Saturday, February 4, 2012

Grab The Next Ring



Some people are planners. I am. Some people prefer to fly by the seat of their pants or let everything work itself out. Other people are in the middle of the spectrum and would like to plan but don’t know where to start. In difficult and stressful situations, even though people may gravitate towards one style or another, good planning can become difficult for anyone.

I have found over years, when people are in a tough spot and it looks as though the ground may crumble beneath them, or the walls may fall down around them, the fear can be paralyzing. Furthermore, good strategic planning is next to, if not entirely, impossible when the planning is surrounded with and based on fear.

It’s like a circus performer who climbs the ladder all the way to the top of the arena, with the intent of wowing the crowd with her acrobatic talents by twirling and swinging on the rings hung from the ceiling. As she reaches out to grab that first ring and take her first leap above the crowd, all she can think about is how there is NO NET below her. Thoughts race through her head as her heart begins to pound and her hands get sweaty. She thinks about is how much it would hurt to fall – if she didn’t die she would at least be paralyzed for the rest of her life. She thinks about how disappointed the crowd would be, and what they would say about her personally -what they will say about her failure. She thinks about her friends and family and how much it will hurt them financially to not have her performing anymore. These thoughts and this fear will be devastating to her. If she hesitates as she reaches out, if she doesn’t get enough momentum, if she doesn’t commit to grabbing that next ring, she WILL stagnate and slip and fall – her worst nightmare come true.

I know most people would say she should rationalize the fear away. If she ever told anyone these thoughts, she would likely hear responses such as, “Just don’t think about it! Buck up! Be brave! Everything will be FINE!” That is BAD advice. Thinking like that never saved anyone. People may get lucky, but that’s all it is – luck. Thinking like that ignores the real and present danger that does exist. The reality of the situation is that she COULD fall. This is very real, and to rationalize it away is just stupid. It’s asking for disaster.

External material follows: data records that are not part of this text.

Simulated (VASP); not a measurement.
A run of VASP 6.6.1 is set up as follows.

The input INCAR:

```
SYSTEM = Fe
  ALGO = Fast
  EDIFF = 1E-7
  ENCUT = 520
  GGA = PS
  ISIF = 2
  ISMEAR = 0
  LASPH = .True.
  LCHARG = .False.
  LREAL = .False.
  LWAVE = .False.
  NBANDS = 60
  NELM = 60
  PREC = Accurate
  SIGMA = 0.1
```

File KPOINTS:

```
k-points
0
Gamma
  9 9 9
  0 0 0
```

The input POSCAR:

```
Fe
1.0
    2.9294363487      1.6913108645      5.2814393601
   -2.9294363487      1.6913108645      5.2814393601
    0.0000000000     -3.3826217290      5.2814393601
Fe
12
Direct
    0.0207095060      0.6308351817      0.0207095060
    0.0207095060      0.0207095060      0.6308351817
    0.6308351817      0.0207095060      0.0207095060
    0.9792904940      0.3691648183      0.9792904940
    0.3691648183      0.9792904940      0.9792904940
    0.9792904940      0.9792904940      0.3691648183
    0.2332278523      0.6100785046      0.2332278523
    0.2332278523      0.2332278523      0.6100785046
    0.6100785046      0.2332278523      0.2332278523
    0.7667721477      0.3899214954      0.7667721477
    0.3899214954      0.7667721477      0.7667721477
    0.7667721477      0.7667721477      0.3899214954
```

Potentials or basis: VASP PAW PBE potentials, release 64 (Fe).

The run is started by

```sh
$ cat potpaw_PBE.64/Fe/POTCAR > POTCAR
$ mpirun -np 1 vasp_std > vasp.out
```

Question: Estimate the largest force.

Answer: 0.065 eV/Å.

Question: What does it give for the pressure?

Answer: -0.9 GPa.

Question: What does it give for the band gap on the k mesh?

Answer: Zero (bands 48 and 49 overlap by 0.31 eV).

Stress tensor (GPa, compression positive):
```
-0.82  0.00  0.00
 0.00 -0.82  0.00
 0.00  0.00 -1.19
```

So what’s a girl (or guy) to do? First, I always recommend people give in to thinking about the worst case scenario. IF she does fall, what would she do? Build a workable plan around THAT FIRST. I’m not talking about a “Plan B” here. This is a contingency plan based on the worst possible scenario. Again – start here. Although you likely will never use this plan, and it may be extreme (you are dealing with worst case here), you create a workable plan. This plan allows you to see that IF the floors do give way and the walls do crumble in your situation, you will be just fine. Life on planet earth will not cease to exist, the sun will still come up in the morning, and more importantly – you will be just fine! I can’t stress this enough.

Starting your planning like this will do something AMAZING for you. It will take away that paralyzing fear. This planning is like weaving a net under our circus performing friend. It lets her know that if she falls, she will be just fine. It allows her to reach out and jump into empty space with all the energy and confidence she needs. For you, it will allow you to fight harder and reach further for that next ring - your BEST case scenario – or even one better. It will also allow you to create a strong and realistic “Plan B” and “Plan C” – you will be able to create workable contingency plans, NOT based on fear. Weaving your net first is the ONLY way to truly address and neutralize the real dangers, while giving you the confidence to reach higher and further.

So weave your net, jump off the platform, gain momentum, and grab the next ring!!